Once Shaw found himself slipping into an inner conversation with a plain looking woman – a pickpocket - on a commuter train; with his Jewish mentor Yael he concluded that she was a demonic figure and that he had been mystically freed from her “spell.” He tells from her viewpoint, the revelations of a woman who realizes she has found her parents in spirit and no longer needs psychotherapy; and recalls family lore about a European gypsy woman who correctly predicted someone’s surprising future.

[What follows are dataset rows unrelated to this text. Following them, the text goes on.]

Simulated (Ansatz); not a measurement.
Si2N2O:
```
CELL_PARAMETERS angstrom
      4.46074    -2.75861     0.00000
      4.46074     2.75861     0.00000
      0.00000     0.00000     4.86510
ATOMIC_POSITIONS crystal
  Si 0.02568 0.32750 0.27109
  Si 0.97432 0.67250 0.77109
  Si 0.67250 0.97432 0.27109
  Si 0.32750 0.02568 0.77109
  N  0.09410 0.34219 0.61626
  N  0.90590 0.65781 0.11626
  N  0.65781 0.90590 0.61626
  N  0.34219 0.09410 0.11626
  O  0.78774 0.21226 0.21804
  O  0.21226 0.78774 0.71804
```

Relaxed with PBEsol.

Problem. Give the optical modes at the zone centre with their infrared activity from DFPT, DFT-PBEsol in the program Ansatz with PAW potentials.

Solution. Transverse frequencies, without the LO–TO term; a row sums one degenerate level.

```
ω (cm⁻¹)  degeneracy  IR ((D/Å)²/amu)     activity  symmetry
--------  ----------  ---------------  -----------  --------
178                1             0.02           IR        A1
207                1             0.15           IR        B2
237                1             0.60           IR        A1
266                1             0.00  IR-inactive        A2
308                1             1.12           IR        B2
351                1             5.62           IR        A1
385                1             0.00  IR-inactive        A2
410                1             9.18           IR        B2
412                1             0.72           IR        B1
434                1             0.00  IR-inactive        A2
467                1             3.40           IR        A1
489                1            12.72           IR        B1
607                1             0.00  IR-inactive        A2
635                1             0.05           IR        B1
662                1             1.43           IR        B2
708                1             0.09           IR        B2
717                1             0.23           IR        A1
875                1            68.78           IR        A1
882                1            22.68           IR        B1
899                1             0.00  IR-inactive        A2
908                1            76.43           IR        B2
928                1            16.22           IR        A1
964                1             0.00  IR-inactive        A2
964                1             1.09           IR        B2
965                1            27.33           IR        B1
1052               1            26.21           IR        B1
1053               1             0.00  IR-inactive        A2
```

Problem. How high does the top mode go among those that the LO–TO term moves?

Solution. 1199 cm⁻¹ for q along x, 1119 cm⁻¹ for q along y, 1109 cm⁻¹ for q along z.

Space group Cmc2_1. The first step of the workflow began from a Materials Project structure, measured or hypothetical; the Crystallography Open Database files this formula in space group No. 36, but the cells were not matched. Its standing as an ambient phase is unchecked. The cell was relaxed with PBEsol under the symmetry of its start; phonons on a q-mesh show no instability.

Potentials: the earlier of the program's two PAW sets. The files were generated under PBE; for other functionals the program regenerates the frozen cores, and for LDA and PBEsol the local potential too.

Shaw has a background in law enforcement, so readers can imagine that some of these 24 well-crafted portraits spring from his knowledge of the criminal mindset, ameliorated by his ability to step back from issues of simple right and wrong to pose meaningful questions from a more nuanced, at times religious, standpoint. Tales are told from varying viewpoints, and assigned dates, some real such as the airplane crash, others perhaps imaginary, but redolent of certain historical time-frames. The author recalls his shock and pursuant feelings when, at age 15, he learned of the John F. Kennedy assassination, looking at its meanings then and now. The most current story, dated 2020, is politically swathed; it concerns the assassination of a mayor trying to deliver a message of “income equality, racial awareness and community activism…to a starving city.”
Quill says: All of Shaw’s offerings are drenched in NYC lore and presence and will be appreciated by the city’s denizens – and by many others, since America’s affection for the spirit of that metropolis has been inculcated through film and unforgettable, timeless headlines.